Quail ($48) is an exercise in subterfuge. On show is the leg, claw one end, and crunchy crust of puffed buckwheat the other; the soft confitted meat sliding off as if it’s a lollipop. Hidden is the breast, gleaming mahogany with molasses and black garlic, lurking under a bitter leaf of radicchio, with attendant blackberries for acidity. Just love these dark, moody, flavours together, speaking as one.

The dining room is handsome, filled with art, orchids, and rotating ceiling fans, with fellow diners close but not too close. Tables are now unclothed but place-matted, and warm hand towels come after finger food, a legacy of the recent L’Enclume residency. Bright, personable waitstaff headed by Jess Mead and Tom Sykes set the right tone.

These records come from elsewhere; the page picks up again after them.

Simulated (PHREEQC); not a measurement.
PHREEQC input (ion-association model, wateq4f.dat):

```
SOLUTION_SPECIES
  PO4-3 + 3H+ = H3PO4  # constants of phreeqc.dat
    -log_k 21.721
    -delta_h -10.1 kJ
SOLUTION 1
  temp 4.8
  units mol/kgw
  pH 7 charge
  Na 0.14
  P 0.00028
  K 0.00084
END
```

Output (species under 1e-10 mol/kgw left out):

Ward is confident with timings and temperatures; not the sort to throw a lamb chop on the grill and hope for the best. Instead, the micro-marbled loin of WA’s Margra lamb is rolled, roasted and rested, sent out with a huddle of broad beans, yoghurt and a beautiful jus ($60). It finds itself in deep accord with an earthy, gamey Farr Rising Gamay ($165) from Geelong, Victoria.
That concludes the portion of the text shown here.